Handling Large Files
A better option is to read the file into a buffer and then split the buffer into an array of buffers by line delimiter. This approach is more efficient for large files because it allows you to process the file in chunks without reading the entire file into memory at once.
Unfortunately, there is not a built-in way in NodeJS to split a buffer by a character. Here are a couple different options:
Option 1: buffer-split package
const bsplit = require("buffer-split");
const buf = fs.readFileSync(fileName);
const delim = Buffer.from("\n");
const result = bsplit(buf, delim);
const lines = _.map(result, (r) => {
return r.toString("utf8");
});
The downside with this package is that it was published in 2016 and hasn’t received any updates since. There are no vulnerabilities currently.

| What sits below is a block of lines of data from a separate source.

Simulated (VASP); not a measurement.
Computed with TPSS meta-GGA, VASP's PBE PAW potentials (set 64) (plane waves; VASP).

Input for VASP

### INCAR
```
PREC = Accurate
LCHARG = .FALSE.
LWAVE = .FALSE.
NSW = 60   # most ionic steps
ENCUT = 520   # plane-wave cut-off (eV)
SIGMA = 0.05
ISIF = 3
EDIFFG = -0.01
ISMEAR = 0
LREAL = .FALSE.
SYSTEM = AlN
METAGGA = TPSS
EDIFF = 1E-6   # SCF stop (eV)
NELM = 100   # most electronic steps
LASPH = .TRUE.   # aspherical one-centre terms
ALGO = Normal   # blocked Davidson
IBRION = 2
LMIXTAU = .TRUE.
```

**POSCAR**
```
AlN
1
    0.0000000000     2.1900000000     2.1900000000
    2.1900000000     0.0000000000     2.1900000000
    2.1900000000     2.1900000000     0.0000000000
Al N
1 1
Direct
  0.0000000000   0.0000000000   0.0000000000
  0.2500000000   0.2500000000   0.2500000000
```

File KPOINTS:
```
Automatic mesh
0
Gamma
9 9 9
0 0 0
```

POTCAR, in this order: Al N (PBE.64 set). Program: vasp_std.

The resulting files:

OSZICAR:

Option 2: inter-ops package
import { pipe, split } from "iter-ops";
const delim = Buffer.from("\n");
const i = pipe(
buffer,
split((value) => value === delim)
);
Option 3: Roll Your Own
function splitBufferToArray(buf, splitStr) {
const bufArr = [];
let start = 0;
let idx = buf.indexOf(splitStr, start);
while (idx !== -1) {
const chunk = buf.slice(start, idx);
bufArr.push(chunk);
start = idx + 1;
idx = buf.indexOf(splitStr, start);
}
if (bufArr.length > 0) bufArr.push(buf.slice(idx));
return bufArr;
}
The correct approach to dealing with large files is to read in the file and then split that buffer into chunks. This will allow you to process the file efficiently and avoid running into memory issues.